Action. Explosions. Suspense and guess what?
Not a single dude in tights with a cape to be seen!
Hollywood surprises us with a winner with No Escape.
Be warned: there’s “no escaping” these spoilers.
Ha. See what I did there? That guy gets it. Yes. You sir. Right there. Thanks for reading.
The setup? After his company goes belly up, Jack Dwyer (Owen Wilson) moves his wife, Annie (Lake Bell) and two young daughters to an unnamed Southeastern Asia country. It borders Vietnam and I could probably figure it out if I felt like looking for a map but I really don’t. Since it wasn’t named, I assume the movie producers weren’t looking to criticize any particular country anyway.
Before I go on, am I the only one who thought Annie was played by Idina Menzel of “Let it Go, Let it Go” fame?
The whole summer I’ve been seeing previews for this film and I’ve been like, “Huh. Elsa’s flexing her acting chops. Good for her.”
And throughout the whole movie, I was like, “Wow. That ‘Let it Go’ chick is really letting an ass whooping go on these bad guys.”
But it wasn’t Idina Menzel. It was Lake Bell. But I swear they look alike, so much so that Idina Menzel will probably get an award for being in this movie that she wasn’t even in.
Plus, I have to be honest, I’ve never heard of Lake Bell before, so now I’m wondering how many times I’ve seen her in other stuff and assumed it was Idina Menzel.
Anyway, the Dwyers aren’t settled into their new digs for more than a few hours when rebels storm the city, overrun the police and military, and start rounding up and shooting Americans/Brits/Aussies, various others they’ve identified as foreign devils.
It’s up to Jack to save his family as the Dwyers manage to stay just a few steps away from being slaughtered throughout the entire film.
People who are used to Owen Wilson being that happy go lucky, laid back mellow dude will be surprised to see him in this role. He still is that “dude” but this movie asks us to consider all the terrible things we might do to save our families, from taking a drastic chance that they’ll survive being thrown across a large gap between rooftops (note in real life they won’t) to beating a man to death who refuses to keep quiet.

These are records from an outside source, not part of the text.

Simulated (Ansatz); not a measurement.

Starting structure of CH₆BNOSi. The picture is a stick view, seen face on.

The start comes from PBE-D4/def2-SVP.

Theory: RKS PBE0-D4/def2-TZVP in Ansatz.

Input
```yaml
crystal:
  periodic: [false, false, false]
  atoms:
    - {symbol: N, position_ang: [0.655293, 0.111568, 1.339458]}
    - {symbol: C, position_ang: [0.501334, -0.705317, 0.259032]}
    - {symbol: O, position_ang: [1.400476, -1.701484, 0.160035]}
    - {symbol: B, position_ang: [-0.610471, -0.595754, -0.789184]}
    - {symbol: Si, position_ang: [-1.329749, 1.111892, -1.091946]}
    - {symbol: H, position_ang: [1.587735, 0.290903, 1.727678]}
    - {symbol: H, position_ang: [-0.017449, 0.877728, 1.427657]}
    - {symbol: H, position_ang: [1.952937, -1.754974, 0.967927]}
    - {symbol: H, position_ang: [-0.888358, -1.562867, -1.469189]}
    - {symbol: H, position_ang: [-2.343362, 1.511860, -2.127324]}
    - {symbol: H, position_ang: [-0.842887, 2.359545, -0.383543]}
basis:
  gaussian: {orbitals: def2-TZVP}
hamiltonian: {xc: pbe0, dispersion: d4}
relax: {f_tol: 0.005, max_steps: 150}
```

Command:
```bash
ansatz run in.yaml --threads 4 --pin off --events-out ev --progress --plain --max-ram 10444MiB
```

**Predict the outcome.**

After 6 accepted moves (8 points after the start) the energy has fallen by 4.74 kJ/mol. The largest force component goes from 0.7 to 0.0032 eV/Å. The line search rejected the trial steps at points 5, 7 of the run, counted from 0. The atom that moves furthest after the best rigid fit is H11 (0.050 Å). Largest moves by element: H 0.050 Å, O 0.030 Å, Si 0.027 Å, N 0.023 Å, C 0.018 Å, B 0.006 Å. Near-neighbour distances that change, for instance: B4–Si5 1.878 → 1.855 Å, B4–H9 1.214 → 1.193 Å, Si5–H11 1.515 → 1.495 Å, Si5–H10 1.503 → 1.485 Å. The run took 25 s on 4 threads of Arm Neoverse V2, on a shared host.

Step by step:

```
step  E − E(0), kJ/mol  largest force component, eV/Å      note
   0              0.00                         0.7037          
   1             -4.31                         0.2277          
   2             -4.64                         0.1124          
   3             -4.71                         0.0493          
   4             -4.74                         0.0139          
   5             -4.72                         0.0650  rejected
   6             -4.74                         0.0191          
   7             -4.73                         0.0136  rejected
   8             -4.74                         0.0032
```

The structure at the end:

It’s like Dupree but with killing.
You, Me and Dupree. God that movie sucked. Don’t even get me started on Drillbit Taylor. All is forgiven though, Owen, you’ve really redeemed yourself with this one.
Pierce Brosnan rounds out the cast as Hammond, a British badass adventurer type who comes to the Dwyer’s aid. He’s a bit mysterious but we’re alerted to his badassery early on when he informs Jack’s kids that he extracted the tiger tooth he’s wearing on a necklace from an actual tiger.
Reviewers have referred to this movie as “stressful” and it is. The stakes are high. We’ve seen a lot of super hero movies this summer with cartoonish violence. I’m not knocking them. I love them. But when a movie focuses around whether a family with two little kids is going to make it or not, it becomes a lot more real than, say, whether or not Iron Man’s suit gets a dent in it.
Love the comic book movies, but it’s good to see that Hollywood hasn’t completely forgotten that action can happen to the non-caped as well.